Balance for Better Business says one-third of directors at the 20 biggest Irish companies on the stock market should be female by the end of 2023
Balance for Better Business says one-third of directors at the 20 biggest Irish companies on the stock market should be female by the end of 2023

No company listed on the Irish stock market should have an all-male board by the end of this year.

That is just one of the targets set by a new Government-commissioned report on gender balance in Irish businesses. 

The report also says one-third of directors at the 20 biggest Irish companies on the stock market should be female by the end of 2023. 

Currently only 16.4% of directors of all Irish publicly listed companies are women, while 15 listed companies still have all-male boards, a statistic which there is broad agreement has to change. 

Established by the Government last year, Balance for Better Business was tasked with examining the gender mix within the governance and senior management of companies in Ireland. 

The independent body, led by people in business, was asked to make recommendations on how women can be involved in decision-making at the highest levels of Irish business. 

Its first report examining the gender composition of Irish publicly listed companies calls on businesses in Ireland to quickly address the low levels of female representation on their boards of directors.

Interim targets have also been set for each year so that companies can measure their progress against annual benchmarks.

The report says Balance for Better Business favours a voluntary approach in which companies themselves take action to introduce the necessary reforms, thereby avoiding the need for legislation to impose gender quotas.

The body says it is pleased to note that progress has already been made since the initiative was launched, with the overall percentage of women on Irish publicly listed boards increasing in the last year from 14% to 16.4%.

But it says the momentum needs to accelerate and to be sustained for balance to be achieved, because in recent years Ireland has slipped further behind other EU member states.

It also says it believes there is a strong business case for better gender balance, including wider access to the entire pool of talent, greater diversity of thinking and increased responsiveness to consumer requirements.

The organisation says it is developing a programme of engagement with major companies and key business influencers to raise awareness of the need for change.

It says it is ready to work with them to identify how we can tackle barriers preventing change.

Last week, new figures from the Central Statistics Office showed just one in nine chief executives (12%) of large enterprises with 250 or more employees in Ireland in 2019 are women.

They also revealed that women make up 28% of senior executive roles compared with 72% for men.

The data also showed that the vast majority of chairpersons at companies were men - 93% - with women making up the remaining 7%, while 80% of directors on company's boards are men and 20% are women. 

Welcoming today's report, the Institute of Directors in Ireland said its recent diversity research found a growing support for gender targets on boards, with support across the board from both male and female directors.

In a statement Maura Quinn, CEO of IoD Ireland, said that while progress may not be a straight line, the targets outlined in this report provide a clear focus for boards, their directors and stakeholders, as well as a means of evaluating its progress on an annual basis. 

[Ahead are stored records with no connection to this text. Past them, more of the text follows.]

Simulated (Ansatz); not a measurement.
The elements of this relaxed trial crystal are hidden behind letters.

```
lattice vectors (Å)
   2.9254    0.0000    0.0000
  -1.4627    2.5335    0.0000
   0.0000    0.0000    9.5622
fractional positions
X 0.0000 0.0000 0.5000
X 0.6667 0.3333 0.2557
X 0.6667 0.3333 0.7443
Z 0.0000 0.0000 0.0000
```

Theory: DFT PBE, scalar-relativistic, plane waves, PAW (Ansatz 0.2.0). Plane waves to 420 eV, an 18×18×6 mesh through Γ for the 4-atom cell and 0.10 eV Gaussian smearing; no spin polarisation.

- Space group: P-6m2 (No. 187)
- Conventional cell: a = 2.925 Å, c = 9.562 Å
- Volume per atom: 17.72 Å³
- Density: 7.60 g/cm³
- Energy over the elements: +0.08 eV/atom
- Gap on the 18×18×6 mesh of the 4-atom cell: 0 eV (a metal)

"Board diversity is not just ‘a nice to have’, it's about what is best for business," Ms Quinn said. 

"Board diversity allows for the best possible talent to be available, which in turn will help a business become even more commercially effective. It is imperative that we now heed this call to ensure there is real traction on this issue in the future," she added. 

Meanwhile, Ibec CEO Danny McCoy, a member of the review group for the report, said today's publication will lead to a welcome step change for boards in corporate Ireland.  

"This is a hugely significant development for business leaders in Ireland and will be embraced as part of the continuing evolution and strengthening of the Irish business model," Mr McCoy said. 

"The measures announced today are a critical element that form part of the holistic approach required to bring about gender balancing across Irish business and society," he added.

Helen Wycherley, President of Network Ireland - which supports the professional and personal development of women - said that companies can gain so much from having more female representation on their boards.

"We know that boards are traditionally male-dominated places so we need to ensure that boards focus on achieving balance - and not just gender but also age and backgrounds," Ms Wycherley said. 

The Network Ireland President said that many women do not even think about going on boards and the benefits are many. 

"They can be a source of income, they will increase confidence and develop connections, they can allow you to give back and absolutely can allow you to make a difference in an area you are passionate about," she added.

Bank of Ireland, which last year set out a target that all management and leadership appointments will represent a 50:50 gender ratio by the end of 2021, also welcomed the report.

"We are committed to creating a diverse and inclusive place to work where our people can be themselves and perform to their full potential," said Francesca McDonagh, the bank's CEO.